We can see the former plot produced by scikit gives the same results.

Onwards to hyperparameters

We can set maxdepth before training anything. This is called an hyperparameter.

The hyperparemeter is set prior to the learning process and may influence it.

  • Here, from maxdepth=2, here is the built tree from the training data:
create_and_show_tree(df, y, DecisionTreeRegressor(max_depth=2))
DecisionTreeRegressor(max_depth=2)

  • Adding one feature and setting maxdepth=3, here is the tree we got:
df["exp_x"] = np.exp(df.x)
create_and_show_tree(df, y, DecisionTreeRegressor(max_depth=3))
DecisionTreeRegressor(max_depth=3)

  • Setting 2 other hyperparameters to some values we may get different trees on the same data used for training (actually the whole data we have here):
create_and_show_tree(df, y, DecisionTreeRegressor(
                max_features=1, max_depth=3, min_samples_leaf=15))
DecisionTreeRegressor(max_depth=3, max_features=1, min_samples_leaf=15)

The tree can even become asymetrical as you can see.

  • Changing again some hyperparameter values:
create_and_show_tree(df, y, DecisionTreeRegressor(
     max_depth=3, min_samples_leaf=10))
DecisionTreeRegressor(max_depth=3, min_samples_leaf=10)

  • What about creating a tree with a very huge max depth ?
df.drop("exp_x", axis=1, inplace=True)
tree = DecisionTreeRegressor(min_samples_leaf=1)
tree.fit(df, y)
DecisionTreeRegressor()
fig = plt.Figure()
sns.scatterplot(x="x", y=y, data=df, ax=fig.gca())
to_predict = np.linspace(0, 100, 1000)
sns.lineplot(x=to_predict, 
             y=tree.predict(to_predict[:, np.newaxis]),
             color='r', ax=fig.gca(),
             label=f"tree with depth={tree.tree_.max_depth}"
            ).set_ylabel("y_true")
fig

We have 1 sample per leave after leaving the tree grow till only max_depth=9

tree.tree_.n_leaves, tree.tree_.node_count, tree.tree_.max_depth
(60, 119, 10)
tresholds = [ x for x in tree.tree_.threshold if x!=-2 ]
ax = fig.gca()
for line in tresholds:
    ax.axvline(line, color='g')
fig

This is what we call overfitting, the noise in the data has been completely captured, not the overall trend…

Random Forest Regression

Framework

It is an ensemble model i.e. multiple models are used to predict an outcome.
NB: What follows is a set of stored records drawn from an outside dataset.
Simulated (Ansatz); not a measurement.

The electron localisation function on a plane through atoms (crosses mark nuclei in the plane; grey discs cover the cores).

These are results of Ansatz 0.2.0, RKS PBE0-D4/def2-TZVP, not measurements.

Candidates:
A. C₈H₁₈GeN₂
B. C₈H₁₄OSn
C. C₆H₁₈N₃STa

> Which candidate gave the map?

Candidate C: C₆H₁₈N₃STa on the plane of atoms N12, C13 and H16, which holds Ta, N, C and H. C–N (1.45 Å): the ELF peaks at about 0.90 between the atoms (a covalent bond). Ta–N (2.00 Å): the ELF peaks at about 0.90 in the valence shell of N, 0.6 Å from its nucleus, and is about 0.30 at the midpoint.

It fits multiple decision trees on various sub-samples of the dataset and uses averaging (mean/average prediction of the individual trees) to control over-fitting.

fitted model

rf = RandomForestRegressor(n_estimators=4, max_depth=1)

n_estimators is the number of trees you want to create.

rf.fit(df, y)
RandomForestRegressor(max_depth=1, n_estimators=4)

Let’s check at the estimators = the models this ensemble model is constituted of.

rf.estimators_
[DecisionTreeRegressor(max_depth=1, max_features='auto', random_state=1936295692),
 DecisionTreeRegressor(max_depth=1, max_features='auto', random_state=1302672136),
 DecisionTreeRegressor(max_depth=1, max_features='auto', random_state=1367348600),
 DecisionTreeRegressor(max_depth=1, max_features='auto', random_state=513403266)]

Oh ! Those are Decision Trees !

fig, axes = plt.subplots(1, len(rf.estimators_), figsize=(20, 5))
for i, tree in enumerate(rf.estimators_):
    plot_tree(tree, ax=axes[i], fontsize=12)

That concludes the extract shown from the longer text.